I have incredibly mixed feelings about this book. I think biomimicry is an invaluable field and Jay Harman is very clearly a passionate, knowledgable, and genuine messenger for the importance and potential of biomimcry.
Unfortunately, I think this book has too many major flaws, which is why I can't rate it higher than "OK":
1) The errors drove me up the wall. Most of them were punctuation errors that could not be explained as writing style, although I saw others in the text as well. It may seem like a petty thing to get hung up on, but this book is not cheap. When someone shells out nearly $30 for something, they should be getting a finished product. All told, it would have taken an editor two days at most to do a final read-through of this book, and a competent editor would have caught those flaws as I did. To see that they sent a book to print with so many very noticeable errors is insulting to me as a consumer.
2) Jay Harman is clearly biased. His dislike of venture capitalists is crystal clear, and in the third act of the book it seemed like he took an opportunity to publicly call out companies who he felt had wronged him in his earlier years. Much of his narration regarding his own work or experiences comes across as smug or bragging; this is a man who enjoys saying "I told you so." His tone was not approachable to me, despite the fact that I really wanted to learn from him. I think he has excellent advice about the field that comes from experience and is clearly very knowledgable, but he needed to take a step back from this book and make it less of a memoir.
3) The fact that animal testing is NEVER MENTIONED seems like a huge oversight to me in a book about saving the environment by accessing "nature's treasure chest" and copying many movements and chemicals found in animals. It doesn't take a genius to realize that some of the research he mentions throughout the book involved animal testing on some level, but he completely skirts around this fact. To talk about biomimcry without honestly discussing how these animal advantages will be accessed by and transferred to humans is deceptive; it seems as if Harman purposefully avoids this issue to avoid a larger debate about the price of human efficiency - is an animal's pain or even life worth a billion dollar industry that could contribute so much to cleaning up the mess we've made of our planet? If a biomimetic product's development involved animal testing, that needs to be talked about openly and honestly. To hide it or pretend it doesn't happen casts doubt on the integrity of the entire field.

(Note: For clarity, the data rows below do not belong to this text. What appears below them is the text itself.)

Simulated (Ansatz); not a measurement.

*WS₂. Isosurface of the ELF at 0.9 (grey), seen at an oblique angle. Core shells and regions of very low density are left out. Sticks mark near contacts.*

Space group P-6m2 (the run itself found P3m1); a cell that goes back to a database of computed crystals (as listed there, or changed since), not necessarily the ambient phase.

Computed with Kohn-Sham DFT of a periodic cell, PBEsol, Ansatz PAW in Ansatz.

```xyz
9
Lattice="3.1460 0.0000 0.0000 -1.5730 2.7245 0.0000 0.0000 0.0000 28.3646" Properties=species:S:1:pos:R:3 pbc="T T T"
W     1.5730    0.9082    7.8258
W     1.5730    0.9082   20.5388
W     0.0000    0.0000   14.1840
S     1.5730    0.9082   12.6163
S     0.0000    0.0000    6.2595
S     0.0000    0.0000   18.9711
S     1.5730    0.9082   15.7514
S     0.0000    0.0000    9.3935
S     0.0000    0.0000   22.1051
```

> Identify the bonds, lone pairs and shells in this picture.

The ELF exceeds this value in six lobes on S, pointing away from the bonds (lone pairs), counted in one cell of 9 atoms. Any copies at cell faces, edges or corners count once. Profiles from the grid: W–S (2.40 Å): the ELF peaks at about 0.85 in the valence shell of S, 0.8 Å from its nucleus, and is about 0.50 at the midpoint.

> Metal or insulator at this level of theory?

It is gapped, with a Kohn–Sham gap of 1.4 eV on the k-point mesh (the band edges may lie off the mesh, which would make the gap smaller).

I believe in climate change, I believe we as a species are in trouble as a result of our treatment of the environment, and I believe biomimcry presents a solution to these problems. This book has a lot of valuable information in it, but ultimately I found it very difficult to read. I struggled to finish it and felt both excitement over some of the innovations I was learning about and very intense frustration over the author's personal biases and the avoidance of animal testing discussion altogether.
I hope this review can help someone who is on the fence decide if this is worth their time, because I still don't really know how to feel about this book.